The Foreign Intelligence Surveillance Court on Tuesday ordered the government to explain what the FBI will do to ensure the bureau does not mislead judges again when applying for surveillance orders like those used in the 2016 investigation of the Trump campaign.
In a 434-page report released last week, Justice Department Inspector General Michael Horowitz found serious failures in FBI procedures for ensuring that applications to the court are complete and accurate.
“When FBI personnel misled [the Justice Department] in the ways described above, they equally misled” the court, Collyer wrote in a highly unusual and pointed statement. “The FBI’s handling of the Carter Page applications, as portrayed in the [inspector general’s] report, was antithetical to the heightened duty of candor” expected of filings under the Foreign Intelligence Surveillance Act (FISA).
The FBI said that Director Christopher A. Wray already has ordered more than 40 changes to address issues raised in the inspector general’s report.
“As Director Wray has stated, the Inspector General’s report describes conduct by certain FBI employees that is unacceptable and unrepresentative of the FBI as an institution,” the FBI said in a statement. “FISA is an indispensable tool in national security investigations, and in recognition of our duty of candor to the Court and our responsibilities to the American people, the FBI is committed to working with the FISA Court and [the Justice Department] to ensure the accuracy and completeness of the FISA process.”
Collyer is the same judge who signed the first surveillance application for Page sought by the FBI in October 2016. Since the court was established in 1978, civil libertarians have frequently criticized its structure as ripe for abuse by government officials.
But in recent years, it has been President Trump’s supporters and conservatives who have been most critical of the FISA process, arguing that unelected bureaucrats targeted the president’s campaign out of political animus. Trump has called the investigation of him a failed coup, and several Republican senators argued last week that the FISA court could not continue without significant changes to its operation.
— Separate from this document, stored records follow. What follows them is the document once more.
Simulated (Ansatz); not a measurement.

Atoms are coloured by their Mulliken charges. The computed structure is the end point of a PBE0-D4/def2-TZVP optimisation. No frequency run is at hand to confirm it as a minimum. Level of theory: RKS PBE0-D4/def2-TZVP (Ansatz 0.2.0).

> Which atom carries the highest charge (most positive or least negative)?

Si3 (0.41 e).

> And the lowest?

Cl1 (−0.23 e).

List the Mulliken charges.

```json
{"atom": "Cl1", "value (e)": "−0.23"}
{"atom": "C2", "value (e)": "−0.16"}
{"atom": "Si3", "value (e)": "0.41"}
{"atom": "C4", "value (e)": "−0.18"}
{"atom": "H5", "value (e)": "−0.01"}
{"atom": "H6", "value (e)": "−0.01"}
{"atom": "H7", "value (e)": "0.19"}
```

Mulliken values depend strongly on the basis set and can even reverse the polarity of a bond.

The inspector general did not find documents or testimony indicating that political bias motivated the FBI to investigate Trump aides. But he found a raft of other problems in how the FBI pursued the case, including that an FBI lawyer altered an email in 2017 to state that Page was not a source for the CIA, when in fact Page had provided the agency information in the past.
That document alteration has been referred to a prosecutor for possible criminal charges. In the meantime, the FISA court has ordered the Justice Department and FBI to provide information about any other surveillance applications in which that same lawyer, Kevin Clinesmith, was involved. A lawyer for Clinesmith did not respond to a request for comment.
The FISA court order raises the prospect that the Page case — which officials conceded received more internal scrutiny than many other applications to the court — may point to a larger problem.
“The frequency with which representations made by FBI personnel turned out to be unsupported or contradicted by information in their possession, and with which they withheld information detrimental to their case, calls into question whether information contained in other FBI applications is reliable,” Collyer wrote.
The accuracy of filings to the FISA court is considered critically important within the government, largely because the court’s work is so secretive that defense lawyers do not get to challenge the factual assertions behind such warrants.
“We can’t trust the secret intelligence court alone to police this process,” said Neema Singh Guliani, a lawyer at the American Civil Liberties Union. “Congress must radically reform the FISA process to increase accountability and ensure that there is a meaningful opportunity to challenge the government’s allegations in FISA applications.”
Horowitz’s review of how the FBI investigated a possible conspiracy between Trump associates and Russia to influence the 2016 election concluded that the FBI had met the low legal threshold to open an investigation but that the pursuit of Page as a suspected agent of the Russian government was plagued by errors, misstatements and omissions.
As a result of his findings, Horowitz has announced he will conduct a broader audit to see whether factual problems with FISA applications extend beyond the Page case. The Justice Department and the FBI go to the FISA court for surveillance authorities in the country’s most sensitive national security cases involving terrorism or espionage.
Collyer’s order requires the government to submit a sworn submission describing what it has done and plans to do “to ensure that the statement of facts in each FBI application accurately and completely reflects information possessed by the FBI that is material to any issue presented by the application.”
In his defense of the bureau, Wray said the problems discovered revolved around a small number of employees who no longer work there and should not taint the entire workforce.
Attorney General William P. Barr and Trump have argued that the inspector general report was too lenient on the FBI. Barr called the bureau’s conduct “a travesty.”
Barr has tapped the U.S. attorney in Connecticut, John Durham, to conduct an investigation of how the FBI and other intelligence agencies worked on the case.
After the report’s release, Trump tweeted angrily that Wray, whom he called “the current FBI director,” was in charge of a “badly broken” agency. “With that kind of attitude, he will never be able to fix the FBI,” Trump declared.
The inspector general concluded that central to the FBI’s court applications for surveillance of Page were a set of allegations provided by former British intelligence officer Christopher Steele. The Steele dossier, as it came to be known, contained allegations against Trump, Page and other Trump associates, and those allegations have been the subject of intense political fighting since they became public in early 2017.
Horowitz concluded that the FBI repeatedly found evidence that contradicted some of the claims in Steele’s reports but did not share that exculpatory information with the Justice Department or the FISA court. Horowitz also concluded that the FBI repeatedly overstated Steele’s reliability as an informant.
In an interview with Fox News Sunday, former FBI director James B. Comey defended the FBI but backtracked from his claim last year that FISA court applications were handled in “a thoughtful, responsible way.”
Comey said he was “overconfident” in the procedures designed to ensure the accuracy of applications to the surveillance court. “There was real sloppiness, 17 things that either should’ve been in the applications or at least discussed and characterized differently. It was not acceptable and so [Horowitz] is right. I was wrong.”